Philippe Couillard leaves politics; makes plea for inclusive Quebec
A premier not known for showing emotion in public couldn't help blinking back a few tears in his farewell address to his party and Quebecers.
Speaking at the National Assembly, Philippe Couillard announced he was stepping down as Liberal leader, and won't take his seat as the newly-re-elected member for Roberval, three days after his crushing election defeat to François Legal and the CAQ.
"The unequivocal general election result, even after a mandate that was marked by a recovery and a historic revival of Quebec, leads me to make this decision," Couillard said. "The desire for change was clearly expressed, so we must accept the consequences."

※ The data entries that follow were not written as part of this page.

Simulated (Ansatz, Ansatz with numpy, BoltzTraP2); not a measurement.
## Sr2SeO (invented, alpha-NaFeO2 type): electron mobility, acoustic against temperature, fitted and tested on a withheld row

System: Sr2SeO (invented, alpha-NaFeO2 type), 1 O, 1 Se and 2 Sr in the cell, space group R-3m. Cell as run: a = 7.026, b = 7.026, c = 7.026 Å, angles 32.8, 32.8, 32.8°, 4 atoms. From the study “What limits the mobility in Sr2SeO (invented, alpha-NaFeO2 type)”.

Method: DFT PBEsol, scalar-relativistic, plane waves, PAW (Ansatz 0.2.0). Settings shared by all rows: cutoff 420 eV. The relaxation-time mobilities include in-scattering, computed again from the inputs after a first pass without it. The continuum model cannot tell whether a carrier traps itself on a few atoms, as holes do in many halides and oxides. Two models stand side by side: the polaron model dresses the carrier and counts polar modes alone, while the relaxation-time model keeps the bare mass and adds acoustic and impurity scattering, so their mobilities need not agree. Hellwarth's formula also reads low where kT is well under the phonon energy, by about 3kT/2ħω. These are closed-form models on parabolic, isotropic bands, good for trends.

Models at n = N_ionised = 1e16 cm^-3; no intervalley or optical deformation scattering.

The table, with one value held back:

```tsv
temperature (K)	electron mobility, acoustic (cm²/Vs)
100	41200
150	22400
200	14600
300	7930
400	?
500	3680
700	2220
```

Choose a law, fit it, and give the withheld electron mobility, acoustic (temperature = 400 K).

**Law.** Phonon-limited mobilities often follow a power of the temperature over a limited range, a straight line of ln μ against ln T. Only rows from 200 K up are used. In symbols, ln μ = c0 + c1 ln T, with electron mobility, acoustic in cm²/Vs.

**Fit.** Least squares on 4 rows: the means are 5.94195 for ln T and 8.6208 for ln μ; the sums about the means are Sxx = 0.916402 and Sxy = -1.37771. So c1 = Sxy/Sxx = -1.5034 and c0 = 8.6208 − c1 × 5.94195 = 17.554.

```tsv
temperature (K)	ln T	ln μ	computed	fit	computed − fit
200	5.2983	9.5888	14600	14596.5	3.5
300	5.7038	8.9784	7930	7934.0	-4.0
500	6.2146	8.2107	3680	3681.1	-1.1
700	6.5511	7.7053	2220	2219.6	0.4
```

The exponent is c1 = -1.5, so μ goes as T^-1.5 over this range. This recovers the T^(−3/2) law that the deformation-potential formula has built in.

As he did during his concession speech on Monday night, Couillard defended his government's record, touting his major accomplishments, including in balancing Quebec's books, increasing accessibility to family doctors, and increasing funding for schools.
"I'm leaving Quebec in better condition than it was in in 2014," he said. "The change has been profound. Our finances are balanced, the debt is in decline, the economy is strong. We are better able to finance our public services, especially education."
During his term, Couillard received widespread criticism for the austerity measures his government brought in to balance those books in the early part of his term.
Speaking in English, he also touted his party's creation of the Anglo secretariat.
"English-speaking Quebecers now have a stronger voice and a better connection within the government," he said. "A well-funded secretariat, as well as a minister dedicated to defending and representing their interests because we are all first-class Quebecers. I want them to know, I didn't do this for short-term electoral reasons, but because of a profound belief in a truly inclusive Quebec."
'More quiet and serenity'
With his wife, Suzanne Pilote, by his side, he choked up, pausing at one point as he talked about her.
"Suzanne and I are heading to a new stage of our lives. It's hard to say today where that will take us," he said. "Towards new challenges and passions, I hope," he said. "Certainly, for more quiet and serenity. It's now time to think a little about us."
Couillard then made a plea to Liberals, and to Quebecers as a whole, for inclusion.
"Newcomers who fill a lot of available jobs do not pose a threat to our distinctiveness in America," he said. "On the contrary, each and every one of them is an essential asset for our growth. It's up to all of us to make sure that they integrate well into Quebec society. To that end, every word, every gesture counts, one way or the other.
"Quebec must remain a welcoming place — an inclusive society where everyone is invited to the table, a place where people are judged for what is in their heads, not on them, and in their hearts, for what they and they can bring us."
Couillard's successor, François Legault, tweeted his thanks Thursday morning for his contributions to Quebec society.
"Politics is demanding and requires courage, and that is worthy of respect," Legault wrote. "I wish him the best of luck for the future.
Speaking in Montreal on Thursday, Prime Minister Justin Trudeau also paid tribute to the outgoing premier.
"I thank Philippe Couillard for his service to Quebecers, and to all Canadians, as premier," he said. "We worked very well together, we had a very positive relationship, and I know that service to his community and his country is at the heart of who he is. I thank him very deeply for that."